Objective evaluation referred to the automatic evaluation by machines of the pronunciation quality of speech. The computer was utilized for objective evaluation of learners’ pronunciation quality, which could overcome the shortcomings of subjective evaluation effectively, reduce evaluation deviations, and improve evaluation efficiency. Objective evaluation had unified evaluation standards, which would highlight its advantages when faced with a large number of speech evaluation tasks. The design of the objective evaluation system should simulate the evaluation process of English experts on the test speech as much as possible. Firstly, the feature parameters of the test speech and the standard speech were extracted, respectively. The pattern matching was performed with the trained evaluation model as well as different evaluation indicators, which were compared for the calculation of the machine score of each evaluation indicator. Finally, the machine scores were mapped and fused to obtain the final score of the test speech.

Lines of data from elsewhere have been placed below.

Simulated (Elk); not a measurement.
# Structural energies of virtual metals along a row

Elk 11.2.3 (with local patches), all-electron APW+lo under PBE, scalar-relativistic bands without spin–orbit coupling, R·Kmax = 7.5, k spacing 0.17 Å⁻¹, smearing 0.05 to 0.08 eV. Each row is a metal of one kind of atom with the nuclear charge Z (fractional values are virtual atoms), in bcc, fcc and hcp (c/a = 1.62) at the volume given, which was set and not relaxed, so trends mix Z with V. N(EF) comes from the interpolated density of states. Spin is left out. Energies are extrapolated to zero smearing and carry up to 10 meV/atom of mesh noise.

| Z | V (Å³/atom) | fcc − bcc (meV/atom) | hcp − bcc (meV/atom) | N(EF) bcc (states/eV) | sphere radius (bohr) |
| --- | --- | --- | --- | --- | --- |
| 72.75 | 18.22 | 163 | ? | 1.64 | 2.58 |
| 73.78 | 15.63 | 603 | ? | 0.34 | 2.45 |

Currently, there are two most common methods for feature analysis of speech evaluation criteria, namely cascade and max pooling. Cascade is all about concatenating and concatenating all feature vectors. If the cascaded fusion is represented by a multiview histogram, one-dimensional column vectors can be obtained, thereby preserving all feature information of each view data [24]. Max pooling is to compute the maximum value of the feature vector and its corresponding position in each view. The calculation is given in the following equation:

In equation (15), M represented the total number of views, and was the j-th feature vector in the i-th view.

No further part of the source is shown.